The manipulation of the manikins is made to suggest at one point a parallel to the sub-rosa and subauricular romance of the wife and her sweetheart. Ultimately, the husband discovers the liaison, offers his breast to the dagger of the other man. But the affair is hushed up without unnecessary stabbing.

Interwoven in this uneven melodrama is the suggestion, to be expected, of men being the sport of hidden strings of fate and passion. But sometimes, as in the actual marionette show put upon the stage, the strings are made too evident by the dramatist. Effects of huge shadows and splashes of vivid color sometimes divert attention from the fact that the characters themselves are pulled about in jerks. Miriam Hopkins, erstwhile of musical comedy, and Fredric March as the lover have several plangent scenes together, and C. Henry Gordon pitches about energetically as the husband. But the trail of the sawdust is over the play.

Alexander Woollcott — "Much effective material thrown to the wind in the writing and to a certain extent in the acting."

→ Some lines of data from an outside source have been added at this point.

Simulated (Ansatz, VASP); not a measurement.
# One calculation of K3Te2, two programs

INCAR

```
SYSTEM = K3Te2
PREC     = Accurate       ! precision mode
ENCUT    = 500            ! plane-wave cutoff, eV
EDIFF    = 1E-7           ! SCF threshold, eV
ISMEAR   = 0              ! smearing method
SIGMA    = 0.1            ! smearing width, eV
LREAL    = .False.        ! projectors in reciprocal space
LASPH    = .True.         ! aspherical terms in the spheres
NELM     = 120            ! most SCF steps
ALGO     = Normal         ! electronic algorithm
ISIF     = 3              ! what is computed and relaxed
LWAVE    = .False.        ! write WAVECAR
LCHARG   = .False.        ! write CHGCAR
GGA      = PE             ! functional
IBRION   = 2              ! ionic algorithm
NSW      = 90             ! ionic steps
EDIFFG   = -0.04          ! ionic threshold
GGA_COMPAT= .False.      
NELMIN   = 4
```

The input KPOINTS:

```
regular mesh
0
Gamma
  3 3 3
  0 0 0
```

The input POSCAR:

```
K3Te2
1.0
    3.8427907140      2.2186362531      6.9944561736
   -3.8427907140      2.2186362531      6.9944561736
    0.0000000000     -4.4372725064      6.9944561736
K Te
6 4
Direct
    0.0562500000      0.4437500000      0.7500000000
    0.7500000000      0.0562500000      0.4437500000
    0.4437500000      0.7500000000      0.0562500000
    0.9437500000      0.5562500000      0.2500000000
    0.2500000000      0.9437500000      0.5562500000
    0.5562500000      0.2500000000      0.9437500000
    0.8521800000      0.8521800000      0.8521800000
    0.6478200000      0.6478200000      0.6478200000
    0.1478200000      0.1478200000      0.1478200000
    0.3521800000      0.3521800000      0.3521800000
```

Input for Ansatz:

Stark Young — "A little melodrama, brightened with the happy gaucheries of puppets in their wires and plumes and shields of brass, but delayed with a loosely threaded tale and vaguish manner of telling."

The Fall Guy. A pleasant game might be played at guessing just which parts of this comedy the spectator had viewed before. It has bright echoes of Clarence and The First Year, besides other ingredients. In fact, it is the unheroic young hero of The First Year fallen among thieves.

Ernest Truex plays, in that softly purring, neatly whimpering style of his, a little drug clerk out of a job, who succumbs in a moment of weakness to harboring a fearsome suitcase, crammed with bootleg liquor. Unknown to him, it also contains illicit narcotics and, when these are discovered, the little clerk naturally goes into the toils. Eventually he turns the tables, captures the head of the dope gang, is awarded by the authors a berth on the detective force out of gratitude for his ingenious acting.

Truex's acting gives vitality to the play, but the authors, James Gleason and George Abbott, have also flecked it with amusing slang and bedecked it with gaudy, entertaining characters. Ralph Sipperly, as a wilful saxophone player, and Beatrice Noyes work themselves into the skin of their parts. The play is notable as the second success of the season on which Gleason has exercised his pen — establishing a record for the winter. He is co-author of Is Zat So?

Percy Hammond — "As amusing a fable as if it had been written by Frank Craven."

Stark Young — "Safe and sound and tried and trusty."